On November 1, Facilities Services (FS) staff joined Mayor Rahm Emanuel and nearly 150 building representatives and partner organizations at the annual Retrofit Chicago Energy Challenge Awards Ceremony held at The Merchandise Mart. On behalf of the University of Chicago, Adam D'Ambrosio, senior director energy services & sustainability, Alfredo (Freddy) Izguerra, energy engineer, and Brian Bozell, energy & utilities manager accepted the 2018 Retrofit Chicago Energy Challenge Award. The University received the award for exceeding the 20% energy reduction goal at Regenstein Library. To view the City of Chicago’s Sustainability Press Release regarding the event, click here.
In 2011, the University joined Retrofit Chicago and selected Regenstein Library as the demonstration building. Participating in Retrofit Chicago required establishing a baseline of energy usage and committing to achieving a 20% reduction in Weather Normalized Source Energy Use (EUI) by 2018. The University exceeded that goal one year early in 2017 through a series of energy projects that reduced the EUI by 22.6%. To view the University of Chicago building profile, click here.

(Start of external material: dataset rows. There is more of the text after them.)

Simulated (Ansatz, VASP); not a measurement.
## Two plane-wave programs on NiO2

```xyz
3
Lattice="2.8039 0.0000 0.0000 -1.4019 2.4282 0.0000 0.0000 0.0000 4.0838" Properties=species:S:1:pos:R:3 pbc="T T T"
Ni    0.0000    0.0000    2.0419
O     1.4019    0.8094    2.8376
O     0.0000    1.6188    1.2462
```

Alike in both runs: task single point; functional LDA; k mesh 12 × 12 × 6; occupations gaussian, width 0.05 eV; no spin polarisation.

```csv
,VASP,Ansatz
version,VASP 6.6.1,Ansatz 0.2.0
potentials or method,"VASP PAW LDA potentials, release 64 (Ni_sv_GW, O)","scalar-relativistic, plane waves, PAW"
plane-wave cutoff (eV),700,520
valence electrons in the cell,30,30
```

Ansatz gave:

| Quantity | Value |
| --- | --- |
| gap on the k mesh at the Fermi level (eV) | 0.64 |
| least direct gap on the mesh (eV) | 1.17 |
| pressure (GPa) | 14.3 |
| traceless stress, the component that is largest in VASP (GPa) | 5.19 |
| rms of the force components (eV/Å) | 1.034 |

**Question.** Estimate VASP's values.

According to D’Ambrosio, Regenstein Library served as a model and proof of concept for our current Greenhouse Gas Reduction (GHG) plan to complete retro-commissioning, implement energy conservation measures and lighting retrofits and controls upgrades at the top-38 buildings responsible for 80% of the University’s GHG emissions by 2025. This award is the result of a great and continuous effort from Kevin Rodgers, former campus energy manager and the Building Automation Systems team starting as early as 2011.
Formerly known as the Commercial Buildings Initiative, the Retrofit Chicago Energy Challenge launched in June 2012, with an initial 12 building participants that were exclusively office space and located in the Loop. Now there are 81 properties participating in the Challenge. These properties include residential, academic, and worship facilities and are located throughout the City of Chicago. Only 30 buildings (six higher education buildings) in Chicago have been recognized by Retrofit Chicago Energy Challenge since its inception.
The energy reduction measures continue to have a positive impact on conservation efforts. D'Ambrosio noted, “Looking at the past 9 months, energy use shows another 5% reduction from the baseline levels.”
FS initiated a new energy management information system (EMIS) that enables our engineers to identify potential targets for energy reduction and chart progress towards our goals. There are a number of buildings that have already achieved significant energy reductions. FS is following this model in 17 other buildings which may also be nominated for the award as projects are completed and results confirmed.